GithubHelp home page GithubHelp logo

crypto_modular's Introduction

Introduction to cryptography - basic modular arithmetics

In the last blogpost we introduced cryptography and dicsussed Monoalphabetic Substitution Ciphers. We could already see operations that are cyclic.
For example, in Caesar Cipher we rotated the letters by 3, which we could imagine as a "circle" with the 26 letters being rotated.
That kind of rotation and arithmetic operations on it is called Modular arithmetics, and while the name sounds scary - some of it is quite straightforward.

Modular Arithmetics - basic operations

The usual example for modular arithmetics is a clock - we know that 5 hours after 11:00 o'clock is precisely 4:00 (assuming a 12-hour clock).
That works because the remainder of 11+5=16 modulu 12 is 4. In mathematical notion, we write 16 = 4 (mod 12).
Normally we work with a finite set of numbers (between 0 and 11 in our case).
Besides the obvious clock example, if you've ever worked with languages like C or Assembly you already kind of got exposed to the idea anyway:

#include <stdio.h>

int main()
{
    volatile unsigned char x = 255;
    printf("%d\n", x+1);
    return 0;
}

This prints out zero since bytes (unsigned char) work mod 256.

Mathematically we like to say that a = b (mod n) if n divides a-b. You can still, however, interpret it that the remainder of a and b from n are the same - those things are equivalent.

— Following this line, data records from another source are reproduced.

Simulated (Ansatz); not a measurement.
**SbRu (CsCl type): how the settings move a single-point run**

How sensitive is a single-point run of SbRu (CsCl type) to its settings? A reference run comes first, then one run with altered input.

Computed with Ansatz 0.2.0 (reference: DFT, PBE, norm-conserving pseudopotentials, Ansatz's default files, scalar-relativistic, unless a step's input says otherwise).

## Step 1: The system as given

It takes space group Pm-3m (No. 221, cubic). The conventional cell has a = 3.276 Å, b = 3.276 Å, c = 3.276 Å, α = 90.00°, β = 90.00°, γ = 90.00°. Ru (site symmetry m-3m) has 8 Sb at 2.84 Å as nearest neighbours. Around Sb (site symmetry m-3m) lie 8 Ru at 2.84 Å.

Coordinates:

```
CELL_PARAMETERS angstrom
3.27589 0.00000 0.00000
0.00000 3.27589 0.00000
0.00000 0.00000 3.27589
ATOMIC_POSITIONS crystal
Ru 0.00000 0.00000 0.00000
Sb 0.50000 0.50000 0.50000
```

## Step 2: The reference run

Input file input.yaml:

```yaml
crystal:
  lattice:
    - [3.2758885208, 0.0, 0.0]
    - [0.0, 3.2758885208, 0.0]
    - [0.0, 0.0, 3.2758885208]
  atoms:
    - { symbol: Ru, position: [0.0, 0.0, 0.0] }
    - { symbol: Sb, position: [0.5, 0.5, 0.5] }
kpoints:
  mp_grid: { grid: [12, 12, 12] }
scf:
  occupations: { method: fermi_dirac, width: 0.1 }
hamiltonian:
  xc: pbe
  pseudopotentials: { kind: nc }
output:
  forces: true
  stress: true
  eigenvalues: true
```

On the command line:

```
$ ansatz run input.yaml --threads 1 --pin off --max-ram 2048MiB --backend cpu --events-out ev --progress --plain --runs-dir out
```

Addition and multipication

Interestingly, addition and muiltipication work "as expected" - for example, you can multiple two numbers within the range and take the remainder: 5 * 6 (mod 12) = 30 (mod 12) = 6 (mod 12).
Another example is 6*4 (mod 12) = 24 (mod 12) = 0 (mod 12). That's strange - we multiplied two non-zero numbers and got a zero!
That property is important enough to give it a name - in math, we say that 6 and 4 are zero divisors. It's quite straightforward to prove mathematically that if work work mod n, then there must be zero divisors if and only if n is not a prime.
Therefore, prime numbers hold special significance in modular arithmetics!

Substruction

In math, substraction is generally addition of negative numbers. What are negative numbers?
Well, the negative of a number is called the additive inverse of it, and that's number that adding it to the positive number results in a 0.
Under modular arithmetics, the negative of a number is simply the modular base minus the positive number. For example, under mod 12 we get -3 = 12-3 (mod 12) = 9 (mod 12).
Because addition works "as expected" and because substraction is practically and addition operation, substruction is also straightforward.

Division

Division is probably the most complicated "basic" arithmetic operation, since it's not defined for every two numbers.
Just like we said substruction is addition of the additive inverse of a number, so does division is multipication with the multipicative inverse of the number. That inverse is the number that results in a multipication result of 1.
The problem is that we can't find such an inverse for every number - 0 cannot have such an inverse (just like in real numbers) since 0 times everything is still 0 so we never get to 1.
Besides 0 we have the zero divisors I mentioned earlier - it's trivial to prove that all numbers that are not zero divisors have a multipicative inverse.
Finding that inverse is a different story. Naively, we could always check every nunmber, but if the modulus is too big then finding it will take a very long time (remember that a number n takes lg n bits to represent it, so brute-forcing all numbers is an exponential operation and therefore - expansive).
To see an example: 5*6 (mod 29) = 30 (mod 29) = 1 (mod 29), so we say 6 is the multipicative inverse of 5, and also, for example, 2/5 (mod 30) = 2*6 (mod 30) = 12 (mod 30). Well, it turns out we could use the Euclidean Algorithm to find that number, very efficiently!

The Euclidean Algorithm

The Euclidean Algorithm generally finds the Greatest Common Divisor (GCD) of two given numbers, and does so very efficiently.
Naively we can calculate the GCD by taking the lowest prime powers of each number, but prime factorization is a computationally difficult problem (in terms of complexity). Therefore, we need a different trick. The basic idea is to see how many times the smallest number "fits" in the larger number but take the remainder only, and then swap roles. Let's take the numbers 5 and 29 for example:

  1. To calculate gcd(29, 5) we see that 29 = 5*5 + 4, so 4 is the remainder. Therefore, gcd(29, 5) = gcd(5, 4).
  2. To calculate gcd(5, 4) we see that 5 = 4*1 + 1, so 1 is the remainder. Therefore, gcd(5, 4) = gcd(4, 1).
  3. To calculate gcd(4, 1) we see that 4 = 1*4 + 0, so 0 is the remainder. Since we got to a remainder of 0, the final result is 1. Therefore, gcd(29, 5) = 1.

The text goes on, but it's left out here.